We’re excited to announce the selected writers for this year’s Anne LaBastille Writers Residency. The Anne LaBastille Writers Residency provides space, time and an inspiring landscape for regional and non-local writers to work on their writing projects, a chance to unplug and connect with other writers, and to tap into their creative self. The residency was generously provided by the estate of Anne LaBastille. This year welcomed 108 applications from talented writers all over the globe. This year’s awarded writers include Madeline Hennessey (Poetry), Noah Stetzer (Poetry), Betsy Kepes (Fiction), Liz Wyckoff (Fiction), Glenn Sandiford (Non-fiction), and Caitlin Chandler (Non-fiction). More about each writer below.

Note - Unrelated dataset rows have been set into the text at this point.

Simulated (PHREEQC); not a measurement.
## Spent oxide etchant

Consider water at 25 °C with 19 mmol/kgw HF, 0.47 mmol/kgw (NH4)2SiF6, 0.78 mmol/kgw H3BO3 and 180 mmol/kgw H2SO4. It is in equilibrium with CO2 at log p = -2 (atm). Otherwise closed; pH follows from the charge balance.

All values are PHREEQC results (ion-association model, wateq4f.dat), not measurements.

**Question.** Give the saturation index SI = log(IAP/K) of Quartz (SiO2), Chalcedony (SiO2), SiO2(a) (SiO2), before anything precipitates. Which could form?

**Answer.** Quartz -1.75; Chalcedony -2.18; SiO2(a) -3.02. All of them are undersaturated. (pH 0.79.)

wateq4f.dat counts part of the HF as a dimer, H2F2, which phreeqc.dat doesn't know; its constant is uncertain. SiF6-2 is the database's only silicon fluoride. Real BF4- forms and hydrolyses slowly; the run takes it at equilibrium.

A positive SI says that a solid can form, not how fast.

Three spaces went to local writers living in the Adirondack region. Resident writers will have a public reading during their two-week residency on Saturday October 14 at 2pm. Contact the Adirondack Center for Writing for directions to Twitchell Lodge at info@adirondackcenterforwriting.org.
About the 2017 Anne LaBastille Resident Writers:
Poetry
Madeline Hennessey grew up in Northeastern Connecticut, majored in English at Skidmore College, and received her MFA in poetry from the Bennington Writing Seminars. During and after college she traveled to Europe, the United Kingdom, and China, to study, explore, and teach. She’s lived full-time in the Adirondacks for three and a half years now, and during that time was able to complete her low-residency MFA and published her first book of poetry, Body of Water, with Ra Press.
Noah Stetzer is an associate editor at Bull City Press in Durham, NC. In 2016, his poetry book, Because I Can See Needing a Knife, was published by Red Bird Chapbooks. He was a finalist for the Claudia Emerson Poetry Chapbook Award and the 1st Annual Tinderbox Poetry Contest. His poems have been nominated for the Pushcart Prize. He has won both the 2015 Christopher Hewitt Award for Poetry and the 39th New Millennium Award for Poetry. Noah’s poems have appeared in many literary magazines, including Pittsburgh Poetry Review, Nimrod International Journal of Prose and Poetry, Green Mountains Review, and Bellevue Literary Review. He is a scholarship recipient from the Lambda Literary Retreat for Emerging LGBT Writers and from the Bread Loaf Writer’s Conference. Born & raised in Pittsburgh PA, Noah now lives in the Washington DC area and can be found online at http://www.noahstetzer.com.
Fiction
Betsy Kepes lives in St. Lawrence County and currently works as a piano teacher and a freelance writer. For many years she has contributed commentaries, book reviews and special projects to North Country Public Radio. She also writes “The Book Explorer”, a column in The Adirondack Explorer magazine. In the summers she travels to the Selway-Bitterroot Wilderness in Idaho to work as a wilderness trail contractor and a fire lookout.
Liz Wyckoff was born and raised in Northern New York, and she has an MFA from Oregon State University. Her short fiction has been published in Copper Nickel, The Collagist, and Quarterly West, among other journals, and she recently received the 2016 Zona Gale Short Fiction Award from the Council for Wisconsin Writers. Her profiles, reviews, and interviews have appeared online at Tin House, the Rumpus, and Electric Literature. She currently lives in Madison, Wisconsin, where she is an editor at the Wisconsin Historical Society Press.
Non-fiction
Glenn Sandiford is currently an Assistant Professor of Environmental Communication at Colorado State University, in Fort Collins, CO. A native of England, he came to America three decades ago to study for a dual Master’s degree in Forest Resources Management & Communications at SUNY ESF. He then worked for the Glens Falls Post-Star as an environment reporter in the Adirondacks during 1989-91. His coverage of a land-use planning ‘war’ there won a major Associated Press award. Seeking to better understand the controversy and its socio-historical roots, he left journalism to begin an environmental biography of an old-time Adirondack guide.
Caitlin Chandler is an American freelance journalist and creative nonfiction writer who has worked abroad for several years. In June 2016 she stood on the border of a demilitarized zone between Jordan and Syria known as “the berm” and witnessed Jordan’s refusal to allow 75,000 Syrian refugees to cross an arbitrary sandbank in the name of national security. The people she interviewed, mostly women, had fled their homes because of aerial bombardment or ISIL. Outside of Jordan, the world hardly cared, as is the case with so many instances of mass displacement and large-scale violence in her lifetime. Over the past ten years, she’s committed to her work in global health and human rights advocacy.